Blackstar Fly 3: The Perfect Practice Amp

I first heard the name Blackstar in a childhood cartoon on CBS. John Blackstar ran around in a loin-cloth and leather booths wielding a glowing sword like He-Man. I hated He-Man and kids who played with him, but I could relate to Blackstar. He was a minority and an astronaut, and had a hot astronaut girlfriend, unlike homosexual He-man who never managed to get it on with Teela. (Then again she was pretty butch.)

Maybe that’s one reason I like Blackstar  amps. Reeves Gabriels’ endorsement is another,  but most of all their amps have great features and sound right. Their HT-1R amp almost replaced my Little Lanilei 1/4-watt amp, but the new Blackstar Fly 3 is really the perfect practice solution for me.

 The Fly3 is a battery powered amp made of plastic, but what sets apart from similar offerings from Marshall, Fender, Vox and anyone with access to a factory in China is the optional Fly 103 satellite speaker. This isn’t just a powered extension speaker — it’s the other half of a stereo pair. This helps the sound of the amp fill the room, and makes the guitar sound a lot better. It also means you can use the amp as PC monitor speakers!

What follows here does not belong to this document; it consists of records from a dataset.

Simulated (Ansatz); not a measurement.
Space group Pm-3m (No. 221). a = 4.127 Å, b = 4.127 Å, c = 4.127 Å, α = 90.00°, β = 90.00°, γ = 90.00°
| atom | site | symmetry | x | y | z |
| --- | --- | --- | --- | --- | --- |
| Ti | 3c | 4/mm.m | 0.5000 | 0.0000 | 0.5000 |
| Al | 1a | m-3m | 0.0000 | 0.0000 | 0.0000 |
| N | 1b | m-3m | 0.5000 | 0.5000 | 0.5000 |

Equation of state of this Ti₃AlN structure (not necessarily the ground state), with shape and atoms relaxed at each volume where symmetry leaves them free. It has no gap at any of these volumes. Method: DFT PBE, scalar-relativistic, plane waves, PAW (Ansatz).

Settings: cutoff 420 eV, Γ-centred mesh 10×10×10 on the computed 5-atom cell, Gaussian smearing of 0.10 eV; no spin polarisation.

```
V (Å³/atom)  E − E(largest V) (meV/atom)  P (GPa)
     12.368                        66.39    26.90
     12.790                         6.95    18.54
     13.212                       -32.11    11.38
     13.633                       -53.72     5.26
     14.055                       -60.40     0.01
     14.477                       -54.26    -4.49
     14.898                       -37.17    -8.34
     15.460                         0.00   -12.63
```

As an amp, the Fly sounds are surprisingly natural. Cleans are warm and clear, overdrive sounds really like a low-gain tube amp, and it cleans up with volume adjustments I wasn’t sure if it’s digital or solid-state, but it sounds good enough for what it is that I don’t care.  The gain and volume controls compensate for each other nicely. Finding the right balance of treble, bass and mids with the ISF control takes a bit of finesse to find the sweet spot. You’d expect an amp called “fly” to have thin buzzy distortion, but this is NOT the case. The highest gain settings are not as satisfying, but the amp takes pedals without issue so that doesn’t matter. Having  digital “tape delay” instead of reverb may also seem unusual, but for me it’s a perfect since I love delay, and am picky about reverbs. Unfortunately the delay does not seem to make use of the stereo speakers to create more ambience.

As PC speakers, they are plenty loud, and definitely a huge improvement over built-in laptop speakers. My roommate was impressed enough to want a pair until he realized it was one of my guitar amps. However I’m a bit spoiled by my my Fostex PM -03 monitors. Compared to those, the Fly sounds but harsh and 2-dimensional, but that comparison is really unfair because the Fostex monitors are 15 watts through a crossover network driving a pair of tiny tweeters. At least the Fly3/103 does not reveal the artifacts in MP3s.

Most of the time I use  AC power supply, but occasionally I forget to plug it back in. Fortunately, battery life from four AAs  is excellent. I’ve left it on overnight, and it played strong the next day for hours. The power supply seems overpriced at $30. You’d probably spend that much batteries in a year. I found a used 6.5V power supply for an old digital camera for $10, cut off the plug, and replaced it with one the right size.

Ironically, the one I got used actual sounds like there is a fly or mosquito trapped inside the plastic cabinet. Maybe it flew in trough the port hole?  Taking it apart to check inside was a scary operation because it’s made of plastic. Pots are mounted on the board, and secured to the panel with nuts. A single screw hidden behind the logo slowed me down initially. Inside, the guts are A LOT of SMT components, so little or no chance of modding.

Unfortunately I never found the source of the tiny buzz, but I like the amp enough that I bought another one for a different room in my apartment.